16. DFI Location Decision. Decko Co. is a U.S. firm with a Chinese subsidiary that produces cell phones
in China and sells them in Japan. This subsidiary pays its wages and its rent in Chinese yuan, which is
stable against the dollar. The cell phones sold to Japan are denominated in Japanese yen. Assume that
Decko Co. expects that the Chinese yuan will continue to stay stable against the dollar. The
subsidiary’s main goal is to generate profits for itself and it reinvests the profits. It does not plan to
remit any funds to Decko, the U.S. parent.
a. Assume that the Japanese yen strengthens against the U.S. dollar over time. How would this be
expected to affect the profits earned by the Chinese subsidiary?
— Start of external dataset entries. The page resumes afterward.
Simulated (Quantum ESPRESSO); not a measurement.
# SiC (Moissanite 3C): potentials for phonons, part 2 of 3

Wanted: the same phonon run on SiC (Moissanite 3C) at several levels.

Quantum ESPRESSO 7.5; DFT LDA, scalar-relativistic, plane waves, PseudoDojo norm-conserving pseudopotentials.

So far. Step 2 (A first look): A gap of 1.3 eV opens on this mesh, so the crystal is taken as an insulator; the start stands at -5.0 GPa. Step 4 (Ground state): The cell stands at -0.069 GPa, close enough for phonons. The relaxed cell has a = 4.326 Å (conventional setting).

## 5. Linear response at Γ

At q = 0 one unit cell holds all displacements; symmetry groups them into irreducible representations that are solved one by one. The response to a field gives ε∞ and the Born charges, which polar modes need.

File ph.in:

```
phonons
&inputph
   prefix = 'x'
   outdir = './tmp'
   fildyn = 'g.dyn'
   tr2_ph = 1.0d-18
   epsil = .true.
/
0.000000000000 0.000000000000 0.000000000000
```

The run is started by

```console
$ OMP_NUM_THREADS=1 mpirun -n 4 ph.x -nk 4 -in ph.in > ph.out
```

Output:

b. If Decko Co. had established its subsidiary in Tokyo, Japan instead of in China, would the
subsidiary’s profits be more exposed or less exposed to exchange rate risk?
c. Why do you think that Decko Co. established the subsidiary in China instead of Japan? Assume
no major country risk barriers.
d. If the Chinese subsidiary needs to borrow money to finance its expansion and wants to reduce its
exchange rate risk, should it borrow U.S. dollars, Chinese yuan, or Japanese yen?
ANSWER:
17. MNC’s Investment Decision. Trak Co. (of the U.S.) presently serves as a distributor of products by
purchasing them from other U.S. firms and selling them in Japan. It wants to purchase a manufacturer
in India that could produce similar products at a low cost (due to low labor costs in India) and export
the products to Japan. The operating expenses would be denominated in Indian rupees. The products
would be invoiced in Japanese yen. If Trak Co. can acquire a manufacturer, it will discontinue its
existing distributor business. If the yen is expected to appreciate against the dollar, and the rupee is
expected to depreciate against the dollar, how would this affect Trak’s direct foreign investment?
18. MNC’s Investment Strategy. Myzo Co. (based in the U.S.) sells basic household products that
many other U.S. firms produce at the same quality level and these other U.S. firms have about the
same production cost as Myzo. Myzo is considering direct foreign investment. It believes that the
market in the U.S. is saturated and wants to pursue business in a foreign market where it can generate
more revenue. It decides to create a subsidiary in Mexico that will produce household products and
sell its products only in Mexico. This subsidiary would definitely not export its products to the U.S.
because exports to the U.S. could reduce the parent’s market share and Myzo wants to ensure that its
U.S. employees remain employed. The labor costs in Mexico are very low. Myzo will comply with
some international labor laws. By complying with the laws, the total costs of Myzo’s subsidiary will
be 20 percent higher than other Mexican producers of household products in Mexico that are of
similar quality. However, Myzo’s subsidiary will be able to produce household products at a cost that
is 40 percent lower than its cost of producing household products in the U.S. Briefly explain whether
you think Myzo’s strategy for direct foreign investment is feasible.